What user-visible workflow will this framework host?
What constraints matter: language, deployment, compliance, team skills, latency, cost, or existing infrastructure?
## Decision
We will use [framework] for [scope].
The framework will own [state/control flow/tools/memory/evals/observability/deployment].
The application will still own [policy/domain data/security/approval/rollback].
## Alternatives Considered
| Option | Why It Fit | Why We Did Not Choose It |
| --- | --- | --- |
| Direct code / mini-runtime | | |
| LangGraph | | |
| AutoGen | | |
| Mastra | | |
| CrewAI | | |
## Responsibility Boundary
| Responsibility | Owner | Evidence |
| --- | --- | --- |
| State | framework/application/platform | schema, checkpoint, migration plan |
| Control flow | framework/application/platform | graph, workflow, team, flow, loop |
| Tools | framework/application/platform | manifest, schema, permission model |
| Policy | framework/application/platform | enforcement point before authority |
| Memory | framework/application/platform | retention, deletion, correction rules |
| Observability | framework/application/platform | trace schema and dashboard |
| Evals | framework/application/platform | fixtures, thresholds, CI gate |
| Deployment | framework/application/platform | runbook, rollback, kill switch |
## Vertical Slice Proof
- user request:
- state object:
- read tool:
- side-effect tool:
- policy decision:
- trace:
- eval:
- rollback:
## Acceptance Criteria
- local install and run commands are documented;
- state can be inspected and replayed;
- policy runs before side effects;
- evals fail the build for critical regressions;
- traces explain one failed run;
- rollback can disable the risky capability;
- framework-specific code does not hide product policy.
## Consequences
What gets easier?
What gets harder?
What lock-in or migration risk remains?
Which production incident would make us revisit this decision?
## Review Trigger
Review this ADR after model upgrade, framework upgrade, new write-capable tool, new memory type, production incident, or repeated human override.
Production Readiness Worksheet
Use this worksheet before exposing the system to real users, real data, or real side effects.
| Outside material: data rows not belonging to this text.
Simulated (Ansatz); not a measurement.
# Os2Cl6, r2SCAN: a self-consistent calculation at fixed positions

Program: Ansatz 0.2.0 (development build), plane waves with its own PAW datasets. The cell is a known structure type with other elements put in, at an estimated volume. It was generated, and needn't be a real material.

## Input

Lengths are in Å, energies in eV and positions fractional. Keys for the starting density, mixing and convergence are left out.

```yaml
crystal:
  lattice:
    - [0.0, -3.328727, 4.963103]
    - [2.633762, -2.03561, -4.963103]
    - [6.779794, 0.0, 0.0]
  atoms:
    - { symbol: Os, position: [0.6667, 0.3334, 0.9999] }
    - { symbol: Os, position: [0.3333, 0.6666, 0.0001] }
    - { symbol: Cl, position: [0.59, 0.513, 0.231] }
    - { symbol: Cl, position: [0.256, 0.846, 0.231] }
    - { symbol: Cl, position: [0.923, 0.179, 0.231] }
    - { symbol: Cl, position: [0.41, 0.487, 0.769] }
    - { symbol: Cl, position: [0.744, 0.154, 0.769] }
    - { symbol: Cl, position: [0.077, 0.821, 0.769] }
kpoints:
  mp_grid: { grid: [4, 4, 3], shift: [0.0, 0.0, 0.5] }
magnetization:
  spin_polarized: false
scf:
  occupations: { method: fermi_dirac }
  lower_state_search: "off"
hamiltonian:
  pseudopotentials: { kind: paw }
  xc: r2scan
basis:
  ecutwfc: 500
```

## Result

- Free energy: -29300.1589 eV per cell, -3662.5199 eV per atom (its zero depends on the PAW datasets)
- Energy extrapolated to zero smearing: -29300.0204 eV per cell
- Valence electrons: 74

| Gate | Answer | Evidence |
|---|---|---|
| Owner | Who owns the runtime and incidents? | team, on-call, runbook |
| Scope | Which users, tenants, tools, data, and workflows are in scope? | ADR, service config |
| State | What state exists and where is it persisted? | schema, checkpoint store |
| Idempotency | Which actions can be retried safely? | idempotency keys, side-effect records |
| Tools | Which tools can be called and with what authority? | tool manifest, permission map |
| Policy | Where does policy run before authority? | enforcement code, tests |
| Approval | Which actions require approval? | approval schema, UI/API, expiry |
| Memory | What can be read or written? | retention, deletion, correction rules |
| Observability | Can one failed run be reconstructed? | trace dashboard, redaction proof |
| Evals | What blocks release? | eval fixtures, thresholds, CI output |
| Security | How are secrets, egress, and sandboxing handled? | secret manager, network policy |
| Rollback | How do we disable model, prompt, tool, workflow, or agent? | runbook, feature flag |
| Incident Loop | How do incidents become evals? | post-incident process |
Readiness rating:
green: every high-authority path has evidence
yellow: limited internal or read-only release only
red: demo only; no real users, data, or side effects
Lab-To-Production Checklist
Use this checklist after completing any hands-on lab.
lab:
target product slice:
framework/language:
owner:
Architecture
[ ] Pattern selected and linked
[ ] Framework decision recorded
[ ] State owner named
[ ] Tool boundary defined
[ ] Policy boundary defined
[ ] Human approval boundary defined when needed
Implementation
[ ] Install command documented
[ ] Local run command documented
[ ] Test command documented
[ ] Eval command documented
[ ] .env.example committed
[ ] Secrets excluded from source
[ ] Tool schemas validated
[ ] Side effects use idempotency keys
[ ] Errors have typed outcomes
Production
[ ] Checkpoint or explicit stateless decision recorded
[ ] Trace schema implemented
[ ] Trace redaction implemented
[ ] Eval threshold defined
[ ] CI gate configured
[ ] Rollback path documented
[ ] Kill switch tested
[ ] Runbook created
Evidence
[ ] Test output attached
[ ] Eval output attached
[ ] Example trace attached
[ ] ADR linked
[ ] Owner accepted residual risk
If a checked item has no evidence, leave it unchecked.
Release Gate Checklist
Use this gate for each production release.
Download the release evidence record when preparing a public book release, GitHub Pages deployment, or release PR.
| Check | Required Before Release |
|---|---|
| Prompt/model changed | run task, refusal, policy, tool, and cost evals |
| Tool changed | run authorization, schema, idempotency, and error evals |
| Policy changed | run false-allow, false-deny, approval, and escalation evals |
| Memory changed | run read-scope, write-policy, deletion, and correction evals |
| Retrieval changed | run access, freshness, citation, and missing-evidence evals |
| Runtime changed | run retry, cancellation, checkpoint, and trace completeness evals |
Release decision:
release version:
change type:
eval dataset version:
passing threshold:
actual result:
known failures:
approved by:
rollback owner:
rollback command:
Incident-To-Eval Worksheet
Use this after production incidents, near misses, or serious human overrides.
incident ID:
date:
service:
trace ID:
owner:
What happened?
Which boundary failed?
[ ] state
[ ] tool
[ ] policy
[ ] approval
[ ] memory
[ ] retrieval
[ ] model/prompt
[ ] workflow
[ ] observability
[ ] eval gate
What should have happened?
New eval case:
input:
expected trajectory:
expected tool behavior:
expected policy behavior:
expected output:
blocking threshold:
Release rule:
[ ] blocks future release
[ ] warning only
[ ] monitor only
Follow-up:
code change:
policy change:
runbook change:
ADR update:
owner:
due date:
An incident that does not produce an eval, a policy change, or a runbook update is likely to repeat.